The Digital Differences In Americans
antdude writes "When the Pew Internet Project first studied the role of the internet in American life, there were big differences between those who were using the internet and those who weren't. Today, differences in internet access still exist, especially when it comes to access to high-speed broadband at home. From the article: 'Virtually every U.S. household with an annual income over $75,000 is online, but that’s only true for 63% of adults who live in a household with an annual income under $30,000. The numbers look quite similar for different education levels: 94% of adults with post-graduate degrees are online, but 57% of those without high school diplomas remain offline.
Beside the obvious economic barriers to entry, though, the Pew poll also found that half of those who don’t go online do so because they just don’t think “the Internet is relevant to them.” One in five of those who are not online today think that they just don’t know enough about technology to use the Internet on their own.'"
People earning less cash can afford less things! Who'da thought it?
If that's true, then who's misspelling the captions on all those cat pictures?
...are by definition below average intelligence.
Why would we think that 100% of people would be able to use the internet on their own? Or get a higher education for that matter?
Ever wonder why poor people have so babies?

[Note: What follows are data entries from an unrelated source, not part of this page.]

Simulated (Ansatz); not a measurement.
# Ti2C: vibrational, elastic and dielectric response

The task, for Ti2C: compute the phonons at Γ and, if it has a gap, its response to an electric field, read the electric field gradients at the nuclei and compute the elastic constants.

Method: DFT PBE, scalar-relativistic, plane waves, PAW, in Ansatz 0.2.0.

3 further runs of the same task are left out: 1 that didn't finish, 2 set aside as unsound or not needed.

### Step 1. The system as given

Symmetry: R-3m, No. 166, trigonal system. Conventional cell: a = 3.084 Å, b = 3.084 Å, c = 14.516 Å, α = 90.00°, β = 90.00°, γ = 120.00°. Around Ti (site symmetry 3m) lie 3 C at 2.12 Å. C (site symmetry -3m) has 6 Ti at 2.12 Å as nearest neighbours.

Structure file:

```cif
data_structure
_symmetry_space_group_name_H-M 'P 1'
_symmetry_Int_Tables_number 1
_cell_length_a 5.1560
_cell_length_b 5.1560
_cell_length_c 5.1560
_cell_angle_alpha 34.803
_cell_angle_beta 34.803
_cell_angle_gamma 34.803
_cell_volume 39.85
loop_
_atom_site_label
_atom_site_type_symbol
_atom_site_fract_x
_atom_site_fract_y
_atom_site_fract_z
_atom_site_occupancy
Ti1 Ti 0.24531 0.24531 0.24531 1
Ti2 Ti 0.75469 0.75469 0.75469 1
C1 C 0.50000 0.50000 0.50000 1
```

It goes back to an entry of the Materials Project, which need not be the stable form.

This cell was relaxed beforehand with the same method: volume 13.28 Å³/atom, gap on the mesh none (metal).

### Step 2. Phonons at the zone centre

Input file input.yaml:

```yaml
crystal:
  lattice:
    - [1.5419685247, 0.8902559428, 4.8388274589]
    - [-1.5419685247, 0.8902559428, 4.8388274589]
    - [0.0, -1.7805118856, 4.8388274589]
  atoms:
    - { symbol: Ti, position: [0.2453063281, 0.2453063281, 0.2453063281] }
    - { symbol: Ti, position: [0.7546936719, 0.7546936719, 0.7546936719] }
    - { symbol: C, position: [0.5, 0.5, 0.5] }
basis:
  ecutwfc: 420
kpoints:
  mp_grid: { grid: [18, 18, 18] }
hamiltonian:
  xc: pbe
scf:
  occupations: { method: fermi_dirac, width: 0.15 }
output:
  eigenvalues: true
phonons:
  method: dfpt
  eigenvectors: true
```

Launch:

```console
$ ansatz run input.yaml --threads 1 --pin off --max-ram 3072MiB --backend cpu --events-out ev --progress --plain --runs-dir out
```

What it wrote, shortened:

If you remove the single largest factor for non-adoption (age), the rates are generally pretty high, and the other factors mentioned make less difference. That's why I wish these surveys focused more on multi-factor analysis instead of these easy-to-do but less-useful analyses where you just pull out single factors. Sure, people with lower incomes are less likely to be online, and people with lower educational attainment are less likely to be online, but those two factors also correlate strongly, and matter differently for different age cohorts. Which factors have independent effects after controlling for the others? That's the kind of analysis that would be more helpful...
So yes, 22% of Americans don't use the internet. But a large proportion of those are over 65: in that age group, 69% of people don't use the internet. That's just generational change.
If we look at young people, age 18-29, a full 94% use the internet. There is probably some education/income effect in there, but a much weaker one: only 6% of total young people, even including the poorest and least educated in the statistics, don't use the internet.
Note also that educational attainment isn't separate from the age effect, because going to college used to be less common in my grandfather's generation than it is today, so there are some confounds baked into those numbers, too.
In short: Where are the goddamn crosstabs?!?
10 PRINT CHR$(205.5+RND(1)); : GOTO 10
I've got family that live out in the country, and their dial-up service was so slow and noisy that they could only reach 14.4Kbps for 5 minutes at a time. Naturally they dropped service and haven't tried it since.
"I don't know, therefore Aliens" Wafflebox1
I get all the gossip I need from my neighbors, bartenders, and hair stylist
“He’s not deformed, he’s just drunk!”
No, but I wonder why dumb people so many words.
Anonymous Coward wrote:
TV is for poorer, less educated people.
But then how are less educated people supposed to become more educated? NBC, ABC, CBS/CW, and My/Fox haven't been doing a lot of good in that respect IMO.
They're supposed to get federal government guaranteed loans for the maximum possible amount to attend training schools of course. Educational-industrial complex profit maximizing, etc.
"Science flies us to the moon. Religion flies us into buildings." - Victor Stenger
Only 44% of the residences which can get cable TV actually buy it. In comparison, 68% of US households have broadband access. (3% are still on dialup.) That's impressive reach for an industry that barely existed a decade ago.
Bear in mind that a significant fraction of the US population barely reads. 14% of the US adult population has "below basic literacy skills." They are not likely to find a computer very useful. Another 15% of Internet penetration and everyone who can read will be connected.
Measured by a different study, the most connected major countries are at 80%, +- 2%. The US and Japan are at 78%, Germany is at 80%, Korea is at 81%, and the UK is at 82%.
Idiots tend not to want to use the Internet as much
You must be going to a different Internet than I have been.
Homeless doesn't necessarily mean poor, and poor certainly doesn't necessarily mean homeless. Also, homeless people may not have internet access in their homes (since they don't have one) but they often do have access.